Yes, yes, yes. Unit tests can be useful in cases like this. But I don't think that they are _the_ way to cope with bugs. It's more like "stating the obvious", and bugs are hardly ever obvious, else they wouldn't be bugs.

I read some comments in D code on github saying "extend unit test to include XYZ". So it's already been tested, it works and it will never be added, just like the

debug writeln()

disappears after the code has been thoroughly tested. If there's a bug, it's not the XYZ that has been tested but the ZYX nobody thought of (or couldn't think of, because it works as unexpected on Windows) :-).

Usually you run standard tests anyway to see if the old stuff still works as expected. Designing unit tests for each module is a bit tedious. And what if you change a function/method? The unit tests will break and you have to write new ones or comment them out. Blah blah blah.

Maybe people expect too much from unit test. They are just a way to test if the program still works as expected in the most obvious cases. But they are not a debugging tool.
December 05, 2014
On Fri, Dec 05, 2014 at 02:39:07AM +0000, deadalnix via Digitalmars-d wrote:
> On Friday, 5 December 2014 at 02:25:20 UTC, Walter Bright wrote:
[...]
> >From the article:
> >
> >"Most importantly, the kinds of bugs that people introduce most often aren’t the kind of bugs that unit tests catch. With few exceptions (such as parsers), unit tests are a waste of time."
> >
> >Not my experience with unittests, repeated over decades and with different languages. Unit tests are a huge win, even with statically typed languages.
> 
> Well truth to be said, if you don't test, you don't know there is a bug. Therefore there is no bug.

Yeah, back in my C/C++ days, I also thought unittests were a waste of time. But after having been shamed into writing unittests in D ('cos they are just sooo easy to write I ran out of excuses not to), I started realizing to my horror at how many bugs are actually in my code -- all kinds of corner cases that I missed, typos that slipped past compiler checks, etc.. More times than I'm willing to admit, I've revised and revised my code to perfection and "proven" (in my head) that it's correct, only to run it and have it fail the unittests because my brain has unconsciously tuned out a big glaring typo staring me right in the face. Had this been in C/C++, the bug wouldn't have been discovered until much later.

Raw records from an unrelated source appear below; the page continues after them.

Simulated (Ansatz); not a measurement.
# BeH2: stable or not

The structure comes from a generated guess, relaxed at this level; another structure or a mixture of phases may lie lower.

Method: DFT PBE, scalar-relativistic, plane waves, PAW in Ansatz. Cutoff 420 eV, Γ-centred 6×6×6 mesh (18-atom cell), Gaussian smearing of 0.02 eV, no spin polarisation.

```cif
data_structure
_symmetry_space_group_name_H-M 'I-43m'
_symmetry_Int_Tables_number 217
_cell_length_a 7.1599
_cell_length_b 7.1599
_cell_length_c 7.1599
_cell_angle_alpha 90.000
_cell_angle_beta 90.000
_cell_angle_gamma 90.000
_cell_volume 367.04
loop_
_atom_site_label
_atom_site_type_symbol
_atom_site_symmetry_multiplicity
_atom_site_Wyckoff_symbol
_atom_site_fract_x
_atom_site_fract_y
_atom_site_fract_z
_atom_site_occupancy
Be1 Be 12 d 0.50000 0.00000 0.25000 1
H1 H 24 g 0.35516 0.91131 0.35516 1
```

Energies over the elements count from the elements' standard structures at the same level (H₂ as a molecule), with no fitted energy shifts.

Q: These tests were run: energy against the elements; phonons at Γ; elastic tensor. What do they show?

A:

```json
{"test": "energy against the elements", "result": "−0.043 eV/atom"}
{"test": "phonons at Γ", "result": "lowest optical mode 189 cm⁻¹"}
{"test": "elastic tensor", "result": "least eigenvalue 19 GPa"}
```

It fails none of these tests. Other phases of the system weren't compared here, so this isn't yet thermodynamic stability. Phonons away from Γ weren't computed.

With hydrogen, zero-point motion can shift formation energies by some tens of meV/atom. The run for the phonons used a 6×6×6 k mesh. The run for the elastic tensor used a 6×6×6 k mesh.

That said, though, for unittests to be actually useful, you sometimes need to change your coding style. Certain kinds of coding style doesn't lend itself well to unittesting -- for example, deeply-nested loops that are very hard to reach into from a unittest, because it may not be immediately obvious how a unittest might test a rare, tricky if-condition buried 3 levels inside nested loops. Usually, such code is actually *never* tested because it's too hard to test -- it's a rare error-condition that doesn't happen with good input (and how many times we succumbed to the temptation of thinking the program is only ever given well-formed input, with disastrous results), too rare to justify the effort of crafting a unittest that would actually trigger it.

This is where range-based component programming becomes an extremely powerful idiom -- separating out the logical parts of a complex piece of code so that there are no longer deeply-nested loops with hard-to-reach conditions, but everything is brought to the forefront where they can be easily verified with simple unittests.

But, some people may not be willing to change the way they think about their coding problem in order to code in a testable way like this. So they may well resort to trying to rationalize away the usefulness of unittests. Well, the loss is their own, as the lack of unittesting will only result in poorer quality of their code, whereas those who are less arrogant will benefit by developing a much better track record of code correctness. :-)


T

-- 
LINUX = Lousy Interface for Nefarious Unix Xenophobes.
December 05, 2014
On Fri, 2014-12-05 at 11:53 +0000, Chris via Digitalmars-d wrote: […]
> indeed they don't catch bugs, because you only put into unit tests what you know (or expect) at a given moment (just like the old writefln()). The bugs I, or other people, discover later would usually not be caught by unit tests simply because you write for your own expectations at a given moment and don't realize that there are millions of other ways to go astray. So the bugs are usually due to a lack of imagination or a tunnel vision at the moment of writing code. This will be reflected in the unit tests as well. So why bother? You merely enshrine your own restricted and circular logic in "tests". Which reminds me of maths when teachers would tell us "And see, it makes perfect sense!", yeah, because they laid down the rules themselves in the first place.
[…]

Developers need to stop thinking "how is this code supposed to work" when it comes to tests and start thinking "how can I break this code". It is how testers and QA work, sadly developers all too often fail to.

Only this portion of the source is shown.